By Emmanuel Sherman and James Harding Giahyue, with The DayLight
In 2016, Numopoh Community Forest leased 7,220 hectares of forestland to Delta Timber Company.
Instead of the forest in Sinoe’s Kpanyan District, Delta harvested logs in another area of the woodland, an investigation by an NGO found two years later. It abandoned logs in the forest and at the Ross Port of Greenville, Sinoe County. Then it failed to live up to the agreement with Numopoh.
But all of this would not have happened had the Forestry Development Authority (FDA) disapproved the agreement. The involvement of Gabriel Doe, Delta’s owner, in the logging industry before and during Liberia’s bloody civil wars means he should not participate in forestry.

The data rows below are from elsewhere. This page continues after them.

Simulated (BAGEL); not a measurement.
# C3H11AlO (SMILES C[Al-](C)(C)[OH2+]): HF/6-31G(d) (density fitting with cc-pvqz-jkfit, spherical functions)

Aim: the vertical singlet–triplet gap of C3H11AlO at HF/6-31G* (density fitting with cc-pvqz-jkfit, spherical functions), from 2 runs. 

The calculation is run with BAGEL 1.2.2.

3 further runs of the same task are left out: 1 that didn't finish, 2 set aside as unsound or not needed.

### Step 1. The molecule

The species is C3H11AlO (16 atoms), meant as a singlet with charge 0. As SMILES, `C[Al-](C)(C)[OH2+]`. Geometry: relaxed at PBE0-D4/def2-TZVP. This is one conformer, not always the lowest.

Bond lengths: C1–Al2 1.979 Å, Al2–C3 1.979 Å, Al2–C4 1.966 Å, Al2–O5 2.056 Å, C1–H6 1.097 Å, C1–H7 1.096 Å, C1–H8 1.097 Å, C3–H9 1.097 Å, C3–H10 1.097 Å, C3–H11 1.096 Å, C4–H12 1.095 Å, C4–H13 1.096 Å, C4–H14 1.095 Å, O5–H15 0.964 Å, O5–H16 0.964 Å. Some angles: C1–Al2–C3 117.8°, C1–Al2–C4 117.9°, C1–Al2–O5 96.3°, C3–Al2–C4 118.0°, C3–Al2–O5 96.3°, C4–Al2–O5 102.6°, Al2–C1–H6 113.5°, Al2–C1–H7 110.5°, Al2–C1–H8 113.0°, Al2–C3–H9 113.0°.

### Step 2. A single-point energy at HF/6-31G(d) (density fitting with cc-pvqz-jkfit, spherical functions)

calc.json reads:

Doe owned the Cavalla Timber Corporation, one of 17 logging companies that either supported militias, participated in, or facilitated the war. An estimated 250,000 people died during the carnage and about a million were displaced.
“Logging revenue was unlawfully used by political elites and warring factions to fund armed conflict[s],” said the Truth and Reconciliation Commission (TRC). “Logging companies shipped or facilitated shipments of weapons and other military materials to warring factions.”
Cavalla had an affiliation with the notorious Oriental Timber Company (OTC), owned by convicted war criminal Guus Kowenhoven, who traded illegal Liberian timbers and supplied guns to then-President Charles Taylor.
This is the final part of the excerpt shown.